Working as the only human barista at a coffee shop catering to the magical is a tough gig on a good day. Bailey Gardener has few options. She can either keep spiking drinks with pixie dust to keep the locals happy, or spend the rest of her life cleaning up the world’s nastiest magical substances. 

Unfortunately for her, Faery Fortunes is located in the heart of Manhattan Island, not far from where Police Chief Samuel Quinn works. If she’d been smart, she never would have agreed to help the man find his wife. 

Bailey found her, all right—in the absolutely worst way possible. 

One divorce and several years later, Bailey is once again entangled in Chief Quinn’s personal affairs, and he has good reason to hate her. Without her, he wouldn’t be Manhattan’s Most Wanted Bachelor, something he loathes. Without her, he’d still be married. 

If only she’d said no when he asked her help, she might have had a chance with him. While her magic worked well, it came with a price: misfortune. Hers. 

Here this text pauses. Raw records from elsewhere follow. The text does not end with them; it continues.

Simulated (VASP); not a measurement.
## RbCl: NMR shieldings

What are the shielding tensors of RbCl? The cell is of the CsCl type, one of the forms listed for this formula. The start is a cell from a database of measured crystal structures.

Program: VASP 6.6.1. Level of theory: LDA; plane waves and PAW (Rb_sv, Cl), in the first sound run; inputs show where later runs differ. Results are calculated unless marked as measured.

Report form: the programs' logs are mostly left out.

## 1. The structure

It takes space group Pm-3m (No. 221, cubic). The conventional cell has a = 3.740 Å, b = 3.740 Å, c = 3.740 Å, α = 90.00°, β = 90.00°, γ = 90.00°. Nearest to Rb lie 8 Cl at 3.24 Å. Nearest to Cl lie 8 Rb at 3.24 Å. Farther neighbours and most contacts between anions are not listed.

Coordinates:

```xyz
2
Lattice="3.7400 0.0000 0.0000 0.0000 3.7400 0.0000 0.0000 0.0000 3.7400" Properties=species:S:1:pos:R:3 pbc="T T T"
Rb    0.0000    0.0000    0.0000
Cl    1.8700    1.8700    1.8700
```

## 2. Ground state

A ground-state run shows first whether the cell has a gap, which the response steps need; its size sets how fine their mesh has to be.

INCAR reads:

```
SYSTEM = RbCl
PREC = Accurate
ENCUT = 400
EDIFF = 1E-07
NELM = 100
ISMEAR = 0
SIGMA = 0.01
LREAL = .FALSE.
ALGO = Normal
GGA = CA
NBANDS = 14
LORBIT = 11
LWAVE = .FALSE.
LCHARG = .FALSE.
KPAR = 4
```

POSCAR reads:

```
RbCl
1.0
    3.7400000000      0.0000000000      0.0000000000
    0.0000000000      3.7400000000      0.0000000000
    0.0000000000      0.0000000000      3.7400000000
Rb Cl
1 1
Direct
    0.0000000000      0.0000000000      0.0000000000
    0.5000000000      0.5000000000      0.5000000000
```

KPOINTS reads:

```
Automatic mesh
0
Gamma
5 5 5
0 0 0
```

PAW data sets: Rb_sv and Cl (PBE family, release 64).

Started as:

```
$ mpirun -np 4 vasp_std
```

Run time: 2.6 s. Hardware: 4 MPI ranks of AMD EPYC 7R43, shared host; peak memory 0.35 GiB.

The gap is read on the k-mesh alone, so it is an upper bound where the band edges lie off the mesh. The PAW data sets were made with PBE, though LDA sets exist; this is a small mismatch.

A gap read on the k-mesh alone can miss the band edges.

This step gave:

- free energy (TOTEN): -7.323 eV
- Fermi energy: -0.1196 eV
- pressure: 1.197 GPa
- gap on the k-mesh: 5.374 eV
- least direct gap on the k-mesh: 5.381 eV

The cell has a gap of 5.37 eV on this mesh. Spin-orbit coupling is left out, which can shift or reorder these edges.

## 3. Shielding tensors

When Quinn’s former brother-in-law comes to her for help, he leaves her with a cell phone and seventy-five thousand reasons to put her magic to the test. However, when she discovers Quinn’s ex-wife is angling for revenge, Bailey’s tossed in the deep end along with her sexiest enemy.

Review:

This is one of the more disappointing books I’ve read lately, since I think it could have been so good! Instead it is too over the top and unfocused. If Blain had had an editor that was willing and able to sit her down and say, “You’ve abandoned your plot in favor of all this sarcastic silliness and it’s not working,” this book could be five-star worthy. Because Blain really can write. But what the reader is actually given is a good start, and then inconsistent plotting, almost no world-building, little to no character development and far, far, far too much snarky repartee. Repartee (as much as I love it) is supposed to enhance a story, not be the sole content of a book! 

What’s more, I don’t think a lot of it held together. We’re told Bailey is unsociable and has no friends. But we see that she does just fine in society and has a whole lot of people who obviously care for her. We’re told she hates Quinn and he hates her, but it’s immediately obvious that neither is true and Bailey would have to be a lot stupider than she’s present to not realize this. Etc. Etc. Etc. 

All in all, I wanted so much more than this book delivered. I want what this book promised. I want what this book had the potential to be.